A good mallet of often overlooked. All too often we settle for a store bought carving mallet or crude instrument we fashioned in a hurry and then live with for years. Before the holidays I decided is was time to make a nice larger mallet for myself and one for a friend. I wanted a mallet that was a little larger and heavier than the average.
I decided to make my new mallet out of cherry and hard maple as they are two of my favorite woods to work with, and I like they contrast they have with each other when finished. The hard maple (Same I used for my workbench) is hard, dense and wears well, and the cherry (From a curly cherry piece I had around the shop) has a nice even tone and finishes well.
In making this sort of mallet, the stock preparation work is more important than the actual turning and finishing. That is why its critical to get the mating surfaces planed dead flat and take the time to clamp it up tightly (don’t starve the joint of glue) but make sure you do not have gaps or you will have unsightly glue lines and a potentially weaker mallet.
Why would someone spend so much time and effort to make a fancy mallet you are only going to beat the heck out of?
If you’ve ever turned a mallet from a single piece of wood and used it for a while you’re likely to see parts of it eventually come flying off — but only from two sides. This leaves you with an unbalanced mallet which may not hit your chisel the way you want. Where quarter sawn grain is exposed the wood is mostly intact after years of use, but where long grain is exposed some hard hits can take advantage of the plane of weakness in the wood causing them to fly off. They break off much the way splitting a piece of wood with a froe separates the grain.
The good news is there is a way to avoid this…

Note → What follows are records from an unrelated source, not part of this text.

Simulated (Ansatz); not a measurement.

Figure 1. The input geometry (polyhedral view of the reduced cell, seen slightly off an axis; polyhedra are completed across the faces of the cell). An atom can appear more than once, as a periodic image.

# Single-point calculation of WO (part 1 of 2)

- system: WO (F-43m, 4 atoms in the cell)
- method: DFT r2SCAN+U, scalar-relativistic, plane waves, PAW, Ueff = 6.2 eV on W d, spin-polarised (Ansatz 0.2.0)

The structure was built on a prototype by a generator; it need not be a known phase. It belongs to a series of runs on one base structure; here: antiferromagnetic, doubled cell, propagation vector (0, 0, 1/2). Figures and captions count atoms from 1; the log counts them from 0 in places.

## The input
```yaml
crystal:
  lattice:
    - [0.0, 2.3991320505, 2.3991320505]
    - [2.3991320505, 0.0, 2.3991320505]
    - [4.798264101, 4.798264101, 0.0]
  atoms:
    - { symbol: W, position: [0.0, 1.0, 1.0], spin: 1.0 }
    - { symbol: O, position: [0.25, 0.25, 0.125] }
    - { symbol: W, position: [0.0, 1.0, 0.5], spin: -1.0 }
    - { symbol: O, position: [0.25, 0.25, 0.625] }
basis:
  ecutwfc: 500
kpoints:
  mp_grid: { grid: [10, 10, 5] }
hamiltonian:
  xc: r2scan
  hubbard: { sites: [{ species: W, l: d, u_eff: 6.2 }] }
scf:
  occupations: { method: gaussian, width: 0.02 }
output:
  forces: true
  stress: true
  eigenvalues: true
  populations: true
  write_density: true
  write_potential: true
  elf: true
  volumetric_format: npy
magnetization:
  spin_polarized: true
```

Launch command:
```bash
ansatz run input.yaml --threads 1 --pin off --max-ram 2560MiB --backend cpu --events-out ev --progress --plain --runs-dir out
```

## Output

By gluing up a mallet as you can see here the hard maple pieces are quarter sawn — so on all 4 sides of the finished mallet you have nice dense quarter sawn hardwood grain oriented in such a way that it should have a nice long service life even under harsh conditions — plus it’s pleasing to look at especially with contrasting woods.
Won’t it break apart with seasonal movement or use? I used Tite-Bond II for the glue which has been proven to be stronger than wood when used in long grain to long grain bonds. The center or handle piece of wood should be a well seasoned hardwood ideally rift sawn and known to be stable. I’ve seen many of these mallets get heavy shop for years and hold up very well. A similar mallet is often a regular project the cabinet and furniture making program at NBSS.
You should take the time to fit the handle to your hand and make it as austere or ornate as you see fit. I particularly like how the laminated structure of the blank results in nice contrasting areas like you see on the bead in the above photo. I do a lot of period work so I was thinking about the 18th century as I turned these mallets. Most of it is finished with the skew chisel and needed almost no sanding. The finish is tongue oil with a very light coat of wax only on the end grain and handle. I look forward to it providing years of solid service.